Walking Historical Shanghai: The Hotel and Theater District Around Tibet Road (Part 1)
I’m in process of developing a new walking tour of Shanghai. After many years of covering the French Concession and the Bund, I’m moving onto new territory, namely the area around the People’s Square/Park, formerly the Recreation Ground of the International Settlement.
While researching my doctoral dissertation on the city’s nightlife of the 1920s-30s, I used commercial maps made in the 1940s to locate all of the leisure and entertainment spaces in the city. I discovered in the process that the area around the Recreation Ground was a hotel and theater district. Many of the city’s earliest jazz cabarets, ballrooms and nightclubs rose up around the perimeter of the Recreation Ground. I’ve always thought that a tour of the perimeter would provide an interesting set of stories. So this morning I walked over to Tibet Road (now Xizang Road 西藏路) and looked around. Here are some preliminary ideas for a walking tour of that area.

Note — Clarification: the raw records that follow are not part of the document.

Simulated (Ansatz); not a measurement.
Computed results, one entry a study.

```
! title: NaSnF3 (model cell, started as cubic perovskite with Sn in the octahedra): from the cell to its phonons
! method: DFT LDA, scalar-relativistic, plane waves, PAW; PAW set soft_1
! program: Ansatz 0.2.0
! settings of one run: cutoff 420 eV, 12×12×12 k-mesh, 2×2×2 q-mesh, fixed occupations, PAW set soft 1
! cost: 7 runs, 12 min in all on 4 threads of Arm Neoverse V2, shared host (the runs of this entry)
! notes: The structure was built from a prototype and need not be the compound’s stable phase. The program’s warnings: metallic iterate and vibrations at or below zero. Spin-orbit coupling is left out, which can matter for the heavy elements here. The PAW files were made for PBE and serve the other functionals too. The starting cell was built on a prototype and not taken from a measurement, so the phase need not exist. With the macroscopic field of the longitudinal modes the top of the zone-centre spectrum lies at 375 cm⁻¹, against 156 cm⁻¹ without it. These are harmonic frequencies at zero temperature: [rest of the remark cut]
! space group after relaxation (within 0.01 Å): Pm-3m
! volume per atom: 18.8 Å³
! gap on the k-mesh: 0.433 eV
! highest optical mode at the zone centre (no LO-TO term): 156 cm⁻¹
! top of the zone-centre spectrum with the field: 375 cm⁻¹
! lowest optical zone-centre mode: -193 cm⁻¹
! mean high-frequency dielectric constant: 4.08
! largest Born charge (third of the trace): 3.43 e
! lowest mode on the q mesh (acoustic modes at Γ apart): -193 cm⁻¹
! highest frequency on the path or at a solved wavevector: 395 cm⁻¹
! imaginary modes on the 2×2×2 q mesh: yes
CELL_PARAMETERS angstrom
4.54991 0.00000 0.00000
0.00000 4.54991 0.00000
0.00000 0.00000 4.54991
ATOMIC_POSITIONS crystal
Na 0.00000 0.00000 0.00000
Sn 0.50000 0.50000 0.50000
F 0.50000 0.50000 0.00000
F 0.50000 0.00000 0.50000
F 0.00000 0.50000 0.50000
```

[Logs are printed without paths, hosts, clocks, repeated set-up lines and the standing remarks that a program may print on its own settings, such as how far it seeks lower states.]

The tour begins at the Shanghai Concert Hall, which was originally known as the Nanking Theater. This hall was physically moved to accommodate the Yan'an elevated road 延安高架. It now holds concerts by international performers featuring a wide range of musical performances.
According to an article on Wikipedia: “Shanghai Concert Hall is located on the intersection of Yan'an Road and South Tibet Road of Huangpu District, Shanghai. It was founded in 1930 as Nanking Theatre. In 1949, its name was changed to Beijing Cinema. In 1959, it was renamed Shanghai Concert Hall. The hall can accommodate 1,122 seats, 640 on the ground floor and 482 on the second floor. The stage is 8.35 metres by 16 metres, covering around 100 sq. metres. The Concert Hall was designed by Chinese architect Fan Wenzhao (范文照) in European style. In order to make way for Yan'an Elevated Road, the hall was relocated in 2007. The project embarked at 10 am on April 15, and cost 50 million RMB. The 5,800 kiloton concert hall was first lifted 1.7 meters, moved east 66.4 meters, and finally lifted another 1.7 meters at the new site, using Enerpac hydraulic cylinders.[1] The project concluded on January 1, 2008. The Shanghai Concert Hall reopened on September 26, 2008.”
The next stop on the tour is the Metropolo Hotel, formerly the YMCA Building, located on Xizang Road just south of the Great World. The plaque on the door features some information about the social and cultural importance of this building in the old days.
After that, we pass by the Great World 大世界, a former theater and amusement center and one of the great icons of Old Shanghai. In the 1930s, this amusement center was notorious for its gambling halls, dance halls, and other fun stuff. After being shut down for several years, the building was recently renovated and reopened. I decided to take a look and see what’s inside. The 60 RMB entrance ticket was a stunner—is it really worth the entrance price? What I found wasn’t very thrilling.
The funhouse mirrors are still there. The open theater is showing a film giving a history of the Great World. The halls on the four floors of the building are dedicated to different activities.
The second floor focuses on food, and you can get a nice variety of Shanghai style delicacies in the cafeteria. The third and fourth floor were featuring special displays of Chinese folk crafts from different parts of China, and there was also a special exhibit on the Silk Road. All were geared for children.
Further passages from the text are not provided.